Notice: All logos on this page are included within the parameters of 17 U.S.C. § 107, which states that the reproduction of a copyrighted work for purposes of criticism and/or comment is not an infringement of copyright. No challenge to the copyrights of these logos is intended by their inclusion here.
Posted 2010 September 6

When I came up with the term "BIC" (baseball in circle), it was to give a convenient label to what I thought must be the most boring type of logo imaginable: a drawing of a baseball, with a circle around the baseball, the team name written either in the circle or across the baseball, and little else. But looking at this logo, I realize I was wrong on one key point: BICs are not the most boring logo imaginable, or at least they aren't the sole possessors of that distinction. This logo is just as bad. Again, we've got the circle with the team name. Instead of the circle going around a baseball, it goes around a monogram. And then there are the crossed baseball bats. Yawn.

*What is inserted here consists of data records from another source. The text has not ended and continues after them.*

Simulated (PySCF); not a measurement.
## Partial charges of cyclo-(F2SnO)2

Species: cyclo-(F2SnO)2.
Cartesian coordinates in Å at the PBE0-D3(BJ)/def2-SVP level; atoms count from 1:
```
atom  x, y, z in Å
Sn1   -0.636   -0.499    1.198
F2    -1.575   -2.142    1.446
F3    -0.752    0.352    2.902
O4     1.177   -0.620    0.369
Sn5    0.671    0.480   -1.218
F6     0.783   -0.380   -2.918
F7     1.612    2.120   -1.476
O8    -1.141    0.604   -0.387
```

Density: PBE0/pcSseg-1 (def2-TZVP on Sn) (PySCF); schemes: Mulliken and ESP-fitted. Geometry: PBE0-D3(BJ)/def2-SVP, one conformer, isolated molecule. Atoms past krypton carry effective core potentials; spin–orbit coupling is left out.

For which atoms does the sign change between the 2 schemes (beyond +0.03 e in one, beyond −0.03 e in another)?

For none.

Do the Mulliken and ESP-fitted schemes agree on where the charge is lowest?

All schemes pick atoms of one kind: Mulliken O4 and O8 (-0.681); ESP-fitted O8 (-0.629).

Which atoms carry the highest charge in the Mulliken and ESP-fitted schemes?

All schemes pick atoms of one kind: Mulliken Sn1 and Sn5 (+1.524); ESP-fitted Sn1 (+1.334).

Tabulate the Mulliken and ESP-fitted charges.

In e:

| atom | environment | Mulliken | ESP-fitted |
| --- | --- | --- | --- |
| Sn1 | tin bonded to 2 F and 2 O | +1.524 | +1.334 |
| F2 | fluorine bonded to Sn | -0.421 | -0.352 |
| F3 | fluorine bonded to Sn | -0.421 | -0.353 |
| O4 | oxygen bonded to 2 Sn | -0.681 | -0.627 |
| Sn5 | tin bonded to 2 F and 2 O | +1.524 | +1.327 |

The bats somehow manage to make the logo less interesting. That's actually impressive: how do you make something more boring by adding things to it? If you imagine this logo without the bats (and better still, without the little baseball next to the "K"), There there's a certain elegance to the logo. It's still not a good logo, but at least it's a clean logo. But the baseball bats send a message to the viewer. That message is, "Yeah, we know. The logo needs something more. But we couldn't be bothered to figure out what that something was, so we said, 'Ah, screw it, slap a couple of bats on it and let's get out of here. It's happy hour at the bar.' It's not like we actually care or anything."

Here is my humble suggestion for what that something was: a red hawk. There, was that so hard?

It couldn't have been that hard, because the team used to have a hawk (albeit not a red one) in their logo. That was a fairly nifty logo. Maybe it was a little on the corporate side, but it could easily have been tweaked to work. Instead, they threw the baby out with the bathwater, and then...well, if I was going to continue this analogy I'd have to say something like "and then they filled the bathtub up with water from the toilet," but that's disgusting so I won't say it.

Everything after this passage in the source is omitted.